Читать книгу Will there be Donuts?: Start a business revolution one meeting at a time - David Pearl - Страница 34
We nearly meet because … it’s an attractive alternative to real work
ОглавлениеSteve, a prominent LA tax and business advisor, takes client service seriously. And so he should. His starry clients are the sort of people who expect him to be on call 24/7.
In case you were thinking your senior people are capriciously demanding, you should spend a day or two in the performing arts where Stars can be really Starry. One tale I know to be true from my time in the opera world is that of a sumptuously gifted but notoriously high-maintenance operatic soprano who was feeling a little warm in the back of her limo while driving through Manhattan. Too grand to lean forward and ask the driver to turn up the air-conditioning, she picked up the limo phone, called her agent in Los Angeles, who then called the driver in New York with the message.

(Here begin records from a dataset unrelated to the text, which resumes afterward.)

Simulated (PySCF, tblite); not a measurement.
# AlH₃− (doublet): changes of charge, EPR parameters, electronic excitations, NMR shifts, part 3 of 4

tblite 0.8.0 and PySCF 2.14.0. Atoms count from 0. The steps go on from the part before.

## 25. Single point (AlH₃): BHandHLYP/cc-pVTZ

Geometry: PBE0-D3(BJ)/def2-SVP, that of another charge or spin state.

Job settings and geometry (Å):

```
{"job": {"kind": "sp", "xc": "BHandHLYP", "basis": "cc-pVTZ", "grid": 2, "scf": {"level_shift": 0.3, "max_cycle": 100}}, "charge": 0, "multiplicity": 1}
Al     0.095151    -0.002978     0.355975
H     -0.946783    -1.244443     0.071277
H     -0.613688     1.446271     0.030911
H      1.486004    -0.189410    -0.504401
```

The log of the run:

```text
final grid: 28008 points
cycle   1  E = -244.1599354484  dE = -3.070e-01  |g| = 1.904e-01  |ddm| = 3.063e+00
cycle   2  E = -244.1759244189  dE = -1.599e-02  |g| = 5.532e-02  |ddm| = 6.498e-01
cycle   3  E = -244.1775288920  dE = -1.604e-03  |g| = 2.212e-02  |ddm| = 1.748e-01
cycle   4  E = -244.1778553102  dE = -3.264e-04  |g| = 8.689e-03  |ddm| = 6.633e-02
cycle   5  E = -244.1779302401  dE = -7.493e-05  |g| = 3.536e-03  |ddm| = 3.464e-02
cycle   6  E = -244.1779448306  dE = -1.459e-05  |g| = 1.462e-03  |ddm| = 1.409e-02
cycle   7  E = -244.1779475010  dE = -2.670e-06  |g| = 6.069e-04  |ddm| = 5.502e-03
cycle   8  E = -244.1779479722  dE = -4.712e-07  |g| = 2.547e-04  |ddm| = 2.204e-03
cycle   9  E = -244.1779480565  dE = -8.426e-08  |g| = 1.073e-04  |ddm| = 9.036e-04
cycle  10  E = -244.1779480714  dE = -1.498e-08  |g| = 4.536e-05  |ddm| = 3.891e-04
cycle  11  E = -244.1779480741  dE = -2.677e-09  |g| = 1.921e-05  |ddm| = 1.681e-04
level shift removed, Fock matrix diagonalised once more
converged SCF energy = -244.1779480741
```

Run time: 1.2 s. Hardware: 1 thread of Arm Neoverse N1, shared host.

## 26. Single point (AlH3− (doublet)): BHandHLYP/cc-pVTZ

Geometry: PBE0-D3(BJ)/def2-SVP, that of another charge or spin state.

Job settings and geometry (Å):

Steve talks of his earlier career in a large corporate practice where he was expected to attend a daily meeting at 11.00 known (I kid you not) as the Donut Meeting because there was nothing much else to talk about. “I was an outlier,” he admits.
I was one of the few people who thought that if you are in a service company that the real priority was to, well, serve clients. I felt that instead of sitting around shooting the breeze there might be things that the client would actually want you to do, things you were, er, paid to do. So I used to excuse myself from the Donut meetings and go to talk to some clients. Actually pick up the phone and speak to them. It seemed to me that most of the others were actually scared of doing that. You’d ask them if they had called client A and they’d answer yes. “When?” Three weeks ago. “And since then?” Well, they’d been busy in meetings.
Clients don’t want to hear you are in meetings. They want to hear you on the other end of the phone. It’s not great telling billionaire clients bad news, but I find it’s always better than hiding away. Instead of holding a Donut meeting, I would go and talk to a few people and get the job done.
Steve has nicely summed up one of the key messages of this book. Instead of holding wasteful meetings, get out there and start having the real meetings and conversations that really matter.
Or, as the T-shirt would say: Fewer Meetings—More Meeting.